Transport Minister Annette King has today been told that the Waikato is doing its bit to get cracking on key regional roading projects.
Mrs King met with the Regional Transport Committee, whose members include Environment Waikato councillors, local mayors and representatives from other key organisations.
Committee chairman Norm Barker of EW said the minister was given a clear message.
"We told her that the region is, for its part, getting on with the research work necessary to secure Government funding for projects such as the Waikato Expressway and Kopu Bridge, as well as advancing the development of rail freight and passenger services in the region.
"Waikato, with 90 road deaths, had the highest regional road toll in the country last year. Getting on with making improvements to our road network is about saving lives and making sure the regional and national economies function smoothly by improving freight and passenger flows."
Cr Barker said new legislation has given regions more powers to set the priorities for the way Government funding was spent on transport infrastructure, particularly state highways.
"Bearing this new power in mind, the Waikato is doing its part to help secure more central Government funding for its priorities, such as the expressway. For example, EW and Hamilton, Waikato and Waipa councils are jointly carrying out the Futureproof sub-regional growth strategy project. Surveys are being carried out as part of developing a new regional transport model and studies are starting on inter-regional transport and freight.
"So we’re getting on with the job in the Waikato. The committee is also pleased to see central Government agencies are looking to work in a more collaborative way with regions on the way ahead.
"Given that the Waikato is a key, nationally important region for such things as the transit of freight and tourism, it’s essential that we all get on with getting things right.
"Otherwise we risk more unnecessary deaths and sub-optimal economic performance."

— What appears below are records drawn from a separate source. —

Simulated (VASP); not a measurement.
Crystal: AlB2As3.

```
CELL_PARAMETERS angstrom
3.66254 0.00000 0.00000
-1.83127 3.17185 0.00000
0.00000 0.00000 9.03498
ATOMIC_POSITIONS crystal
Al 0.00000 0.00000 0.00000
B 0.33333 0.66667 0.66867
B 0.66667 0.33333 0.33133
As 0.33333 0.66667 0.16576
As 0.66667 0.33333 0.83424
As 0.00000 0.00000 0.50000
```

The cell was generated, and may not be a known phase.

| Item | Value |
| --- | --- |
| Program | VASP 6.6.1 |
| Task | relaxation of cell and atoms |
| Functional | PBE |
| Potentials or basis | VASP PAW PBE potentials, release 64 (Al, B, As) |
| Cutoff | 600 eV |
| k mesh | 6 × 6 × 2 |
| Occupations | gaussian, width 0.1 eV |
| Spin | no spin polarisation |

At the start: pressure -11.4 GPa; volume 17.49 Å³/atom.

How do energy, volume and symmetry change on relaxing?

Mrs King said she believed the Waikato may need to consider a regional fuel tax if it wanted to accelerate transport-related projects faster than what current levels of anticipated Government funding might allow.
Cr Barker said after the meeting that there were no firm plans for a regional fuel tax in the Waikato but agreed it was a possible longer-term option to speed up projects agreed to by the Regional Transport Committee.
"It is something we will have to have a conversation with our community about at some point," he said.
Cr Barker stressed to the minister that committee members were very unified on making solid progress on improving the Waikato’s transport networks.